Students can't play with the UW Jazz Orchestra to get performance credits necessary to graduate.
Credit:Michael Foster Rothbart courtesy of UW-Madison University Communications

Does jazz count? Not if you're a college student who wants to graduate as a music major at the University of Wisconsin-Madison.

A Facebook campaign is waging war. In its first day, Friday, the protest site Help Save UW Jazz gathered more than 100 supporters. It's now up to 173. One of the first was Joan Wildman, jazz musician and UW professor emeritus of music.

The protest page is administered by Alyssa Kroes, a graduating senior and member of the UW jazz orchestra.

"I think it's going well," she says of the protest. "Through this past year, especially, our director, James Doherty, has been trying to fight for the rights of jazz. It's been hard to watch."

Her page urges supporters to write to the university chancellor, the dean of students, and the dean of the College of Letters and Science.

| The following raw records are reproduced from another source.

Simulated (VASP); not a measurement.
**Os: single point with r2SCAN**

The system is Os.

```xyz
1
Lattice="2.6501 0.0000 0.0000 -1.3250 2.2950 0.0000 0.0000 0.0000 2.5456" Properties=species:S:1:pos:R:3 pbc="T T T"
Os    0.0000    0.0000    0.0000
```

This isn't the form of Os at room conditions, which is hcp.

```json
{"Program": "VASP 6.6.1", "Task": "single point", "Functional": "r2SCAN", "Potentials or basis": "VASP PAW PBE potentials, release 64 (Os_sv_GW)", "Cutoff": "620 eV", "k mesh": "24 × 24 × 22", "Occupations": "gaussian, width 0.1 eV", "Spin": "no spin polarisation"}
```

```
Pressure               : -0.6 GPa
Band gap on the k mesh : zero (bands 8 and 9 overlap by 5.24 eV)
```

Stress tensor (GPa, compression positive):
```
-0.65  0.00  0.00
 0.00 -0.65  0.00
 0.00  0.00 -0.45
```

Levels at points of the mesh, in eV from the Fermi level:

At issue is whether or not instrumental performance majors can claim large-ensemble performance credits for jazz. Right now students can get the credits necessary to graduate only by taking orchestra or wind ensemble.

It's odd that the UW's commitment to jazz is even being questioned. In 1971 it gave Duke Ellington an honorary Doctorate of Music. In 1972 he returned for a week-long festival honoring his work. Ellington taught master classes and even penned "The UWIS Suite" in honor of the university.

However, "The fact is, we don't have a jazz degree on the books," says John Schaffer, director of the School of Music.

He's sympathetic. After all, Schaffer plays jazz bass. But it all comes down to money. If he had the budget, "I would have a huge jazz program! I would have a huge jazz program! Yes, yes, yes."

Schaffer says he's worked all year to get jazz added to the curriculum of at least the music education majors, whose degrees are awarded in partnership with the School of Education. He expects the fix to be in by next fall.

He has already been working to do what the protesters want, but quietly. He wants to create an endowed jazz position, and has already found a donor willing to give $1 million, half the amount necessary.

"As soon as the other half comes in, we're going to do a national search for a full-time jazz faculty member," says Schaffer, "at which point we will put some type of a jazz degree back on the books. When we do that, that ensemble will be the primary ensemble for students on that degree track."

Jazz will then count as a performance credit. In the interim, he worries that controversy could derail the delicate dance of fundraising.

"I'm concerned that this thing might get out to the ears of our anonymous donor," says Schaffer. "The donor was willing to work with me to leverage this gift. Dean [of Letters and Science] Sandefur was willing to put in another 1/2 to 3/4 of $1 million leverage to make this position actually happen."

This morning James Doherty, the UW jazz orchestra's director, sent a written apology to Sandefur, while backing up his students.

"While I did not specifically encourage this particular movement -- it is entirely a product of dissatisfied students -- I do support my students," he wrote.